This one’s shot through with “feel good.” October 3rd, 1956. Romeo and Juliet performed at the Royal Opera House by the famed Bolshoi Theatre Ballet Company. It was the first time in 200 years that the Bolshoi had performed abroad.
It was a consummation devoutly to be desired. There was so much excitement, so much anticipation.
I see this story as a gonfalon. You know that word? A gonfalon is a banner or pennant, especially one with streamers hung from a crossbar.
Well, if that October 3rd performance of Romeo and Juliet is the main part of the gonfalon, the streamers – the sidebars – are pretty interesting in their own right.
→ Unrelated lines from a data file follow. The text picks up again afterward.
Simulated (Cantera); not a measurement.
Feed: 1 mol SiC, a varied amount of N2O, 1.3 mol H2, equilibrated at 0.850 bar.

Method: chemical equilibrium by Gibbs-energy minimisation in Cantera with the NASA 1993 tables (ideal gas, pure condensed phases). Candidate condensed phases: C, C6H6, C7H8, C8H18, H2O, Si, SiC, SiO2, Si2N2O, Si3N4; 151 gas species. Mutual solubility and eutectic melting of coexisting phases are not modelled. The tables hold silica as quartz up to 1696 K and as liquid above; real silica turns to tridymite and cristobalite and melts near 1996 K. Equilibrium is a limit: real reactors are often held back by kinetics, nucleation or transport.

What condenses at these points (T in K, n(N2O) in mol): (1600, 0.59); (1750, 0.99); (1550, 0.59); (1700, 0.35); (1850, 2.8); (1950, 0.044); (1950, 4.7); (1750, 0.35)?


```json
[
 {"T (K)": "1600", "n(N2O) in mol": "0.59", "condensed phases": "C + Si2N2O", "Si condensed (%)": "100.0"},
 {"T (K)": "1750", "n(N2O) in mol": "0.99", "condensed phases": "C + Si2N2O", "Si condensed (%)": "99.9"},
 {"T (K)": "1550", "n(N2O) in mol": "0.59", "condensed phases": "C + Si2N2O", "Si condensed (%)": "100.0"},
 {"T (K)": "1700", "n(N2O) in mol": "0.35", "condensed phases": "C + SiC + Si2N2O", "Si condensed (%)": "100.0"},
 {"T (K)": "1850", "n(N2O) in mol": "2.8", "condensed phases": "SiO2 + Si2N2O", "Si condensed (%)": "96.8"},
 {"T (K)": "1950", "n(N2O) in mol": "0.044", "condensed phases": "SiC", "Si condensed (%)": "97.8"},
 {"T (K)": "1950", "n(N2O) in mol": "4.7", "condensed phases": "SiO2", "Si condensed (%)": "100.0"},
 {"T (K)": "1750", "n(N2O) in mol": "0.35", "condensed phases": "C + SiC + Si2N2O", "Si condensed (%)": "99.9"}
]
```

One streamer would be that the Russians came over six months before the tour to measure the stage of the Royal Opera House. Turns out that Covent Garden has a much smaller stage than the Bolshoi Theatre in Moscow. The proscenium opening is 42 feet, compared with the Bolshoi’s 69 feet and six inches. And the Royal Opera’s stage depth is 56 feet, a lot less stage than the Bolshoi’s 128 feet. Smaller, more restricted space necessarily meant new versions of the four ballets the Bolshoi performed in London.
Another streamer hanging from the gonfalon – the amount of scenery the Bolshoi shipped over to London. 80 tons of it. More than twice the amount Covent Garden officials were expecting. The English ballet company Sadlers Wells paid a return visit to Moscow in November and they only took 45 tons of scenery with them.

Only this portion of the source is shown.